On Friday, October 4, 2013, Google released the fifth edition of its Penguin update. If this latest version of Google’s web spam hunting algorithm has you concerned, you’re not alone.
What is Google Penguin?
Penguin’s job, in the most basic sense, is to devalue manipulative links. It does this to penalize websites that use one or more of the following tactics that Google has stated are against the Webmaster Guidelines.
Examples of Penguin bait include:
- paid backlinks
- low quality backlinks (typically generated using automated tools)
- large numbers of links with optimized anchor text
- excessive link exchanges
- text advertisements that pass PageRank
- other types of links listed on the link schemes webpage
Over time, since the initial launch of the Penguin algorithm in April 2012, Penguin has been improved. This is the fifth update, which Google calls Penguin 2.1. This is a minor release after the major Penguin 2.0 update that launched in May 2013.
A Summary of Penguin Releases
- Penguin 1.0: April 24, 2012 (impacted around 3.1% of queries)
- Penguin 1.2: May 26, 2012 (impacted less than 0.1%)
- Penguin 1.3: Oct. 5, 2012 (impacted around 0.3% of queries)
- Penguin 2.0: May 22, 2013 (impacted 2.3% of queries)
- Penguin 2.1: Oct. 4, 2013 (impacted around 1% of queries)
A Brief Overview of Penguin 2.0
Google said Penguin 2.0 was a “next-generation change” in its Penguin algorithm. At the time, Penguin 2.0 was said to affect roughly 2.3% of web queries, which had the biggest impact since the initial Penguin hit on April 24, 2012.

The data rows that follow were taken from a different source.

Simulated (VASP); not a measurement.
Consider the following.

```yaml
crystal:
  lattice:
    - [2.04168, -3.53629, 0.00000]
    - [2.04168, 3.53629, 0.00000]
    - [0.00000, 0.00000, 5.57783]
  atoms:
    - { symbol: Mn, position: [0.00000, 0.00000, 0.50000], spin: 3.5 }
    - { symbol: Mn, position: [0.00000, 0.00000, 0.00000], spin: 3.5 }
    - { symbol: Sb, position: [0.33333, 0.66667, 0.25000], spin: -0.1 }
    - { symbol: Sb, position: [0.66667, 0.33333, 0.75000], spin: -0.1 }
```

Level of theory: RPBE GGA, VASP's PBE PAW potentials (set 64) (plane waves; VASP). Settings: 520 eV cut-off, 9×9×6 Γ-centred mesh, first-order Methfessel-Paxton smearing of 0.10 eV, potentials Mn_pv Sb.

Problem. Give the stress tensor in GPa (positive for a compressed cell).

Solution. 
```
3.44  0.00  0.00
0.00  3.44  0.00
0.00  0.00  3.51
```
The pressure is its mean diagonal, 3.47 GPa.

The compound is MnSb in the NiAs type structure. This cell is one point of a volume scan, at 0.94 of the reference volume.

After releasing Penguin 2.0, Matt Cutts, head of the Google web spam team stated, “So this one [2.0] is a little more comprehensive than Penguin 1.0, and we expect it to go a little bit deeper, and have a little bit more of an impact than the original version of Penguin.”
I wrote some in-depth guides on Penguin 2.0 and how to recover from it here:
From Penguin 1.0 to Penguin 2.0, the main change was the depth of the algorithm. Whereas Penguin 1.0 only looked at homepages of offending sites, Penguin 2.0 introduced the ability to crawl internal pages and identify manipulative links and on-page spam.
After announcing Google Penguin 2.1 on Friday, Matt Cutts stated that the new version of Penguin should affect roughly 1% of searches “to a noticeable degree”. While the latest release may not have as big of an effect as the 2.0 release, it still has a significantly larger impact than the previous minor refreshes.
So, what changed? While it’s still too early to tell definitively what changed, Glenn Gabe has posted an analysis that details some of his findings. My conclusion from reading his article is that Penguin 2.1 still targets all the same types of links that previous iterations have targeted.
The likely difference between Penguin 2.0 and Penguin 2.1 is simply a deeper level of analysis; the ability to crawl and analyze even deeper-level pages to identify spam activities happening at a deeper page-level. Glenn Gabe’s recommendations for recovery remain unchanged since Penguin 1.0, as do mine.
How Does Google Hummingbird Fit In?
Many folks that follow Google know that they recently released Google Hummingbird. Does Hummingbird replace Google’s Penguin and Panda? The short answer is no.
Hummingbird replaced Google’s old search engine algorithm. The new Hummingbird is designed to improve Google’s search algorithm so it can handle more complex queries in a conversational manner (think voice requests from a mobile device). Google Penguin is being incorporated as part of Hummingbird but does not replace it. Google Penguin will continue to be updated to augment Hummingbird as they enhance the algorithm.
Has My Website Been Hit by Penguin 2.1?
I recommend that you monitor your organic search engine traffic for at least two weeks after a Penguin update. If your traffic dramatically drops during this time, it’s likely due to a Penguin update. I recommend Google Analytics for monitoring your organic search engine traffic.
Also, be sure to check your Google Webmaster Tools notifications to see if you have any manual penalties applied to your website. If you don’t have a Google Webmaster Tools account, set one up here.
How to Recover from Penguin 2.1
Step 1) Identify the offending backlinks
If you think your website has been hit by Penguin, the first step is to identify inbound links which may have been targeted by Penguin. I wrote an article here on how to do that, but this process is for advanced webmasters only, and is quite time-consuming.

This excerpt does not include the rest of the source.